Ancient Killing Machines [Peter W. Petschauer]


In true psychohistorical fashion, I hope this proposal meshes history, psychology, and in this case poetry.

I will distribute and read my poem, “Ancient Killing Machines,” and then discuss how I arrived at this understanding of the viciousness of “my” Ancient heroes. Overlooking it, maybe excusing it, prepared the underlying attitudes and sensibilities of whole civilizations to tolerate 20th-century viciousness in Central Europe. It was especially men of the middle and upper classes that were affected by this attitude; they read the ancient accounts in Latin and Greek, as I did. A group fantasy of sorts penetrating deeply into our understanding of the world.

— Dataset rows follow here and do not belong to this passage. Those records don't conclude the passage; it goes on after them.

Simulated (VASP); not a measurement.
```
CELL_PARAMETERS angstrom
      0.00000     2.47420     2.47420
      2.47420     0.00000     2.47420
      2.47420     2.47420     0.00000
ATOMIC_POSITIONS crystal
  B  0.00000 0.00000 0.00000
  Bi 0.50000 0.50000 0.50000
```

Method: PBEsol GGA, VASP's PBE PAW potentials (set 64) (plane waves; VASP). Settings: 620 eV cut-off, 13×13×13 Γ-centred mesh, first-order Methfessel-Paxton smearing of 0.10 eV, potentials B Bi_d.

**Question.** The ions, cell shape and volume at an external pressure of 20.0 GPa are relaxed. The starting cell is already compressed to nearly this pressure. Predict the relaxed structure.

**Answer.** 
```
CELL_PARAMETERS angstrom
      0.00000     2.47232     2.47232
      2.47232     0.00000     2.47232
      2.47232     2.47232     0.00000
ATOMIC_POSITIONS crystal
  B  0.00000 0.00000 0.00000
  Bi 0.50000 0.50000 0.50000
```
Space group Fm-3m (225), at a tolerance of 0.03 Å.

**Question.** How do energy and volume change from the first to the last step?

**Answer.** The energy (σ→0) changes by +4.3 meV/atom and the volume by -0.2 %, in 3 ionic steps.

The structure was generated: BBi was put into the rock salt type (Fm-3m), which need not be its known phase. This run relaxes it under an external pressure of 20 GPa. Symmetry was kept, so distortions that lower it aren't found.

I may choose Briseis and Penelope to show how the fashion in which women were treated illustrates overall attitudes toward them and general ideals that reemerged in Italy and Germany.

Short bio:

Peter W. Petschauer, PhD, Dr.hc, Professor Emeritus of History, Appalachian State University, Boone, NC. He is the Scientific Advisory Board Member of German Association for Psychohistory and Political Psychologie (GPPP) and the Book Review Editor of Clio’s Psyche.

Dr. Petschauer is an author and poet, with books published in the US and internationally. Some of the published books include An Immigrant in the 1960s; Becoming an American in New York City (2020), Hopes and Fears, Past and Present (2019), A Perfect Portrait (2016), The Face of Evil; The Sustenance of Tradition (2014). His articles appear in Clio’s Psyche, The Journal of Psychohistory, and Jahrbuch für Psychohistorische Forschung.